Soccer Magazine

AC Monza 2 Hellas Verona 0

By Stuartnoel @theballisround

Sunday 6th November 2022 3pm – Serie A – Stadio Brianteo, Monza

Day two of the weekend and the sun was shining, whilst the rain continued to fall back in England. Naturally breakfast involved the smallest possible cup of coffee and a dirty look when I asked the waiter if they could rustle up a bacon sandwich. Perhaps my mistake was not asking for pancetta, or using my emergency travel Marmite on my croissant that offended him so much. But when he spotted me looking at my map of Monza his eyes lit up.

“I Bagai” he said, which translates as I discovered later not to my smart tan man bag but to “The Boys”, one of the nicknames of Associazione Calcio Monza, Serie A’s newest side, having been promoted for the first time last summer.

Monza is most famous for the location of the Italian Grand Prix, held traditionally on the first week of September. The circuit, just a few miles north of the town centre, has hosted the annual race every year since the competition began in 1950 bar one season, meaning it has hosted more F1 races than any other circuit. Tens of thousands of motor racing fans head to the town for the three-day event every year, meaning that you’d think public transport could cope with a sudden influx of people. Or perhaps not as we discovered.

The football club have spent most of their history in the 2nd and 3rd tiers of Italian football, naturally with a few bankruptcies thrown in for good measure, the most recent being in 2015, which eventually paved the way for the arrival of a man very well known in these parts – Silvio Burlusconi. The former president of AC Milan and Italian Prime Minister on four separate occasions, no stranger to controversy and the courts, took over the club in 2018, through his holding company Fininvest. Since then the club has risen from Serie C to Serie A, via the playoffs.

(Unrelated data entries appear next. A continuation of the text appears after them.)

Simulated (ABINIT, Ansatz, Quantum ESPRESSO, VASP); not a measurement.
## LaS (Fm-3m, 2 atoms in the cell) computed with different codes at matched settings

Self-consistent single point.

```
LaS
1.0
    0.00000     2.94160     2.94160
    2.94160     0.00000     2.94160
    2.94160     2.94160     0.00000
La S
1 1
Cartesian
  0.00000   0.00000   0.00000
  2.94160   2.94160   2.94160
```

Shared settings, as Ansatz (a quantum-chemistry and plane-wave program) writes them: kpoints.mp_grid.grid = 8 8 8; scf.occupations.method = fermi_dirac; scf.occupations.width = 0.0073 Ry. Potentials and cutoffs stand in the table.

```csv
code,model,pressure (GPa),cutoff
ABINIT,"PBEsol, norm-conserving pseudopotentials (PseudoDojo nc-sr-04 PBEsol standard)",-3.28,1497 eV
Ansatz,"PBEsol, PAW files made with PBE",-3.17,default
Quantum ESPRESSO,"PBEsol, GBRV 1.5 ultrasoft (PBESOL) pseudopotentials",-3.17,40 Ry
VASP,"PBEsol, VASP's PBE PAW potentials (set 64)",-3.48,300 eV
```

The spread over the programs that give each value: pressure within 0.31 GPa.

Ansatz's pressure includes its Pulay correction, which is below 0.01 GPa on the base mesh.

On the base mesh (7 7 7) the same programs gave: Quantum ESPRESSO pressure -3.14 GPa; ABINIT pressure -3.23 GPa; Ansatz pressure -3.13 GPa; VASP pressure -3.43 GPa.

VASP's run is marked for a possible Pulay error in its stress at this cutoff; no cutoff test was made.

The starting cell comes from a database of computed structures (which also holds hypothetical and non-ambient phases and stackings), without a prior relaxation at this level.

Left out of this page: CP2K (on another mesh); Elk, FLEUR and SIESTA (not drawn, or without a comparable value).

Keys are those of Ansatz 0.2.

Being their first season I had thought tickets for games at the 15,000 capacity Stadio Brianteo would be hard to come by. But, as I saw in buying my €14 AC Milan tickets, nothing is what it seems in Italy these days, and four tickets, albeit ones exposed to the elements, were easily procured through the official website. To be fair, all tickets, bar the €50 to €100 ones are open air at Monza and whilst the weather at this time of the year can be very wet and very cold, we struck lucky with warm Autumnal sunshine when we eventually made it to the ground.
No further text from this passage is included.